HTTP URL/URI Rewrite Rules in OpenLink Virtuoso

Tim Haynes
OpenLink Virtuoso Weblog
5 min readDec 1, 2017

Why Rewrite URLs/URIs?

There are several reasons why you might want a web server to rewrite URLs.

  • Shorter, tidier URLs are more elegant and more memorable.
  • Security concerns may require masking invocation of web-applications.
  • Certain kinds of requests may require different handling (e.g., images may be served directly from a filesystem, while other requests may be handled by a script interpreter).
  • Old URL forms may need special handling when the underlying implementation changes (e.g., query variable names and/or acceptable values may change, but have clear mapping from old to new).
  • Search engines sometimes penalize pages with long query string URLs.

What are Rewrite Rules?

Rewrite Rules are a system for mapping, transforming, and redirecting requests received by a web server engine.

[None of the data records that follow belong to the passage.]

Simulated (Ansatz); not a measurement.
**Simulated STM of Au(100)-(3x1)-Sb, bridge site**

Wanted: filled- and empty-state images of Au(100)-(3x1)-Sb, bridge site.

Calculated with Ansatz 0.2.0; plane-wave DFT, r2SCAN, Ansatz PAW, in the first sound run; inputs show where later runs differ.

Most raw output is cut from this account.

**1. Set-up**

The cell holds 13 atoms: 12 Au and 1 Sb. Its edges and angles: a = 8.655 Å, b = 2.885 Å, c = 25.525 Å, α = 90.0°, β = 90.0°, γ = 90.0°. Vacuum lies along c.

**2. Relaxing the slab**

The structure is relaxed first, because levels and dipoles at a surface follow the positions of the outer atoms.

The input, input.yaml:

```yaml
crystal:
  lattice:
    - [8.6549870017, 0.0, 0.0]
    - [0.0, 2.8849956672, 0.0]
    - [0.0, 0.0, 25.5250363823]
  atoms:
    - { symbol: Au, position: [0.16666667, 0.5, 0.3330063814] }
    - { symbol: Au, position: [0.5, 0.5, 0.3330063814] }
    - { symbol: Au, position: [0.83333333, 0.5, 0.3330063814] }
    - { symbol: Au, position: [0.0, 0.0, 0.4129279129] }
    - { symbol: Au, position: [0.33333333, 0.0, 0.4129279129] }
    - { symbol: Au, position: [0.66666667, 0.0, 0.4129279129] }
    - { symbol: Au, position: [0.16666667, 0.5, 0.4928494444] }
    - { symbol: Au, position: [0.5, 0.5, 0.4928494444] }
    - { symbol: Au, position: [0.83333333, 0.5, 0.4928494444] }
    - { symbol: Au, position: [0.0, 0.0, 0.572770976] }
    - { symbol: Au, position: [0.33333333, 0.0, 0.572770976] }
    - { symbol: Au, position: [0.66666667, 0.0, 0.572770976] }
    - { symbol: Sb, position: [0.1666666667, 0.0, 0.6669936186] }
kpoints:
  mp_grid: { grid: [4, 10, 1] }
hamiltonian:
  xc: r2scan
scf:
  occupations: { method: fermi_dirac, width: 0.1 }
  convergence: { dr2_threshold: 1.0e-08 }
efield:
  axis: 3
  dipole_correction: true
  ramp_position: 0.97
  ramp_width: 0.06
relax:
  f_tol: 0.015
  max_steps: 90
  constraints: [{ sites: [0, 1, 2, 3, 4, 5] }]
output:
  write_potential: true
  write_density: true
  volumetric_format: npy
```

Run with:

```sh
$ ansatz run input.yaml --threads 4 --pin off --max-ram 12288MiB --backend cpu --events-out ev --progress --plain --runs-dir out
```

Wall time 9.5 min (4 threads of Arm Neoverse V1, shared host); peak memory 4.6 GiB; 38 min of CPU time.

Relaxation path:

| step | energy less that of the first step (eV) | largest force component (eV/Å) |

Virtuoso offers a web-based interface for configuration of rewrite rules, which are handled on a per vhost basis. (A vhost is a virtual host, which is a mechanism by which a single server at a single IP address can invisibly provide web services for multiple host or domain names.)

Each rewrite rule consists of three parts:

  1. a pattern against which to match incoming requests, with some criteria determining which aspects of the request should be matched and the order in which rules should apply
  2. the type of redirection to use
  3. a destination pattern (which may reference parts of the incoming request)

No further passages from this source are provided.